LOS ANGELES — Turkeys: Main course or animal companion?
OK, so it isn’t even close. According to the industry group National Turkey Federation, more than 46 million of the big birds will be served as Thanksgiving dinner this year. Just a few hundred will get to experience the holiday as a pet, said turkey rescue Farm Sanctuary.
“I believe they make amazing companions, but they are different than cats or dogs,” said Susie Coston of Watkins Glen, N.Y. For one thing, turkeys get too hot and are too messy to come indoors, said Coston, the national shelter director for the Farm Sanctuary.
Taking the large bird on as a companion requires more responsibilities than owning a dog or a cat, experts say. “If people are adopting domesticated turkeys, they should be aware that it’s not a simple endeavor and would take a considerable amount of work,” said NTF spokeswoman Kimmon Williams.
“Turkeys as pets is a complicated question,” she added.
Like other animals that serve as companions to humans, turkeys come in different breeds, with some weighing as much as 60 pounds, Williams said. Every turkey has its own personality — and some can be aggressive, she said.
Most pet turkey owners agree the birds aren’t the kind of pets that can be walked on a leash or dressed for the Christmas family photo.

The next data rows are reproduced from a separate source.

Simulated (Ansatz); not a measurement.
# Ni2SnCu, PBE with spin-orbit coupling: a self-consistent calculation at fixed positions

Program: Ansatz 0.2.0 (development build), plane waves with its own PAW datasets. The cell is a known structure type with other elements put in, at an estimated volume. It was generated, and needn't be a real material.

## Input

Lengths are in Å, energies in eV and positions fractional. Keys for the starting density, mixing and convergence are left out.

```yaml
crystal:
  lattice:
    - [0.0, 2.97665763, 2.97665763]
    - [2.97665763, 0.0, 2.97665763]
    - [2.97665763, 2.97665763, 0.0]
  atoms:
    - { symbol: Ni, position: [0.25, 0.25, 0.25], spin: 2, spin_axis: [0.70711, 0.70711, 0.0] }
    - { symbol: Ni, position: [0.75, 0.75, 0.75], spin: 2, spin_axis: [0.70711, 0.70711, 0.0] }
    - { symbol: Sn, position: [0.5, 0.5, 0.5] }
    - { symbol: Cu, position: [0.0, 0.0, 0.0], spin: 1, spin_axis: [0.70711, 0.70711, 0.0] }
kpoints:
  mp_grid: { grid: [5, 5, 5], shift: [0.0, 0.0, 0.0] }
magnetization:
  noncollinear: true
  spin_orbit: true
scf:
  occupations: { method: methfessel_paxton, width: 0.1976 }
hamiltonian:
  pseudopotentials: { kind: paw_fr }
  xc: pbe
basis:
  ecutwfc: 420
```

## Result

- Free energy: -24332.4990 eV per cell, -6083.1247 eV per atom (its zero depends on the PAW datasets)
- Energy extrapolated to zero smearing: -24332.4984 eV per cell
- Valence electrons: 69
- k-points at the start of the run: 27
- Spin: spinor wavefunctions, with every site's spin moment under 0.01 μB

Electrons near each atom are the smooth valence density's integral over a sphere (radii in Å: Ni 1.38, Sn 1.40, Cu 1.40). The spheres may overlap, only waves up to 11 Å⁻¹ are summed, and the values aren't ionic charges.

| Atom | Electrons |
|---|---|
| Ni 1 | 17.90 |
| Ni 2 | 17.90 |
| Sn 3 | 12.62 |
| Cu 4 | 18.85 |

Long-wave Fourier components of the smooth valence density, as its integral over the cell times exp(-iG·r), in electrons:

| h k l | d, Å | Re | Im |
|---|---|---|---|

“Turkeys are inherently nervous and do not tend to be warm and cuddly. Turkeys also need plenty of space to run around in and be fed the appropriate diet,” Williams noted.
Still, Karen Oeh, who will be getting four pet turkeys just before Thanksgiving, said she preferred them over dogs.
“Dogs are needy to me. They need affection, attention, security, they always need you to do something for them. With the turkeys, I don’t feel guilty because I didn’t take them to the park and throw the Frisbee,” said the Ben Lomond, Calif., resident.